Law & Numbers - News Tax

Auditor’s approval is no guarantee that NAV won’t fine you...

22.09.2016 (Hungary)

It’s common knowledge that in Hungary, calculation of the corporate tax liability is based on the items recognised in the accounting books. But a nasty surprise could lie in store for taxpayers who think they can apply the principles of accounting recognition fully in the course of calculating corporate tax.

The tip of the iceberg

The accounting act is based largely on the principle of prudence. This is to ensure that a business takes all the expected losses into account in good time, and that it can only state a profit in the balance sheet (and pay out dividends against it) if it appears certain that the profit will actually be realised. The logic of the corporate tax act, however, is fundamentally different. Here, the aim is to enable the tax authority to collect the highest possible amount of tax as soon as it can, while ensuring the lowest degree of flexibility for the taxpayer.

Owing to the differing logic of accounting and taxation, when calculating the tax base, the tax law differs in many respects from the recognition of accounting items that provides the basis for taxation. For example, the act on corporate tax does not allow depreciation to be recognised in line with the accounting act, does not permit provisioning, and only allows impairment to be recognised under certain conditions; but it is even very strict about determining when a claim is to be deemed non-recoverable. The purpose of all these provisions is to protect the tax base: the system should not provide taxpayers with an opportunity to exploit certain flexibilities in the accounting rules with the sole purpose of reducing their tax liability. And this is probably fair.

Below the surface

The practice of the tax authority and the courts in past years, however, has shown that the differences between accounting and corporate tax are not limited to the areas that are expressly defined in the corporate tax act as tax base modifying items. In the recent past this has led to the determining of a tax shortfall in many instances.

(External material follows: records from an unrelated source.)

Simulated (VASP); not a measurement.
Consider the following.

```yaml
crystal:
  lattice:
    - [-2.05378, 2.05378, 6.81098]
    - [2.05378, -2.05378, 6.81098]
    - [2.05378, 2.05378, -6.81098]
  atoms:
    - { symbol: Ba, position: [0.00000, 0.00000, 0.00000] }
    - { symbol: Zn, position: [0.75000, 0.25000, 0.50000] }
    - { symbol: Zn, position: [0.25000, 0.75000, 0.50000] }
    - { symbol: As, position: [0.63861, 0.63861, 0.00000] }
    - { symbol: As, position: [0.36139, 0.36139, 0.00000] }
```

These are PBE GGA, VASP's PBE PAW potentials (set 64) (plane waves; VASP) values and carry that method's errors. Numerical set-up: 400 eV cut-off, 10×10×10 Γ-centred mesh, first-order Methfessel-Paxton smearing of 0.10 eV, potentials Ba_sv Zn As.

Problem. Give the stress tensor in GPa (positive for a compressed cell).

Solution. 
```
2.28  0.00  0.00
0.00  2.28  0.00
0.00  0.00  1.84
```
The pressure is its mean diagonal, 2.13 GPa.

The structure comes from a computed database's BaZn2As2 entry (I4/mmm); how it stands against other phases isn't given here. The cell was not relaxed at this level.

In a recent case, a prudent enough company wrote off one of its investments, having realised that its business objectives related to a project would not be achieved. In the view of NAV (the Hungarian tax authority), however, it was too cautious, because it was still too early to determine with absolute certainty that the project had failed. On these grounds the tax authority determined a tax shortfall for the year in which the business wrote off – both in its accounts and in its tax return – the assets related to the investment in question. The sting in the tail was that the company was also subject to the Robin Hood tax, where losses cannot be deferred, and so when exactly the write-off was accounted for was far from irrelevant.

In another case, the business already knew that a product, almost at the end of its shelf life, was entirely unsaleable in the market, and so it wrote off its value in the company’s books. NAV, on the other hand, concluded that even if a product’s sell-by date expires in a few days, it can still be sold, and therefore – at least from a tax perspective – recognising the loss was not warranted. This case also ended with the imposition of a substantial tax penalty.

Recent judicial practice reveals many other similar cases. These usually centre on the fact that while the business recognises a loss in accordance with its accounting policy, the tax authority does not accept the grounds for doing so, and accordingly, does not permit its impact to be stated in the tax return. This is an alarming tendency, especially given that it is not clear where the boundary lies beyond which a loss is recognisable in accounting terms but not for the purposes of the tax laws. It is also to be noted that, the tax laws do not even give an explicit mandate for the tax authority to challenge the accounting, and so the legal basis for this practice on the part of the tax authority is also highly questionable.

The way ahead

It’s clear that just because an event is correctly booked in accounting terms, it is by no means certain that NAV will also approve of it. Even where the auditor has signed off on the accounting recognition of a given item, the tax authority may still call into question the recognition of that item for the purposes of corporate tax. When booking every major accounting event, therefore, it is advisable to give special consideration to how the business intends to state the item in question when it is time to fill in the corporate tax return.

The option of switching to IFRS, which will be introduced from 2017, is likely to bring further complications. This is because IFRS allows much greater freedom with respect to certain accounting matters than the currently effective accounting act. It is not clear at the moment how this will influence the already ambiguous boundaries between the accounting act and the act on corporate tax.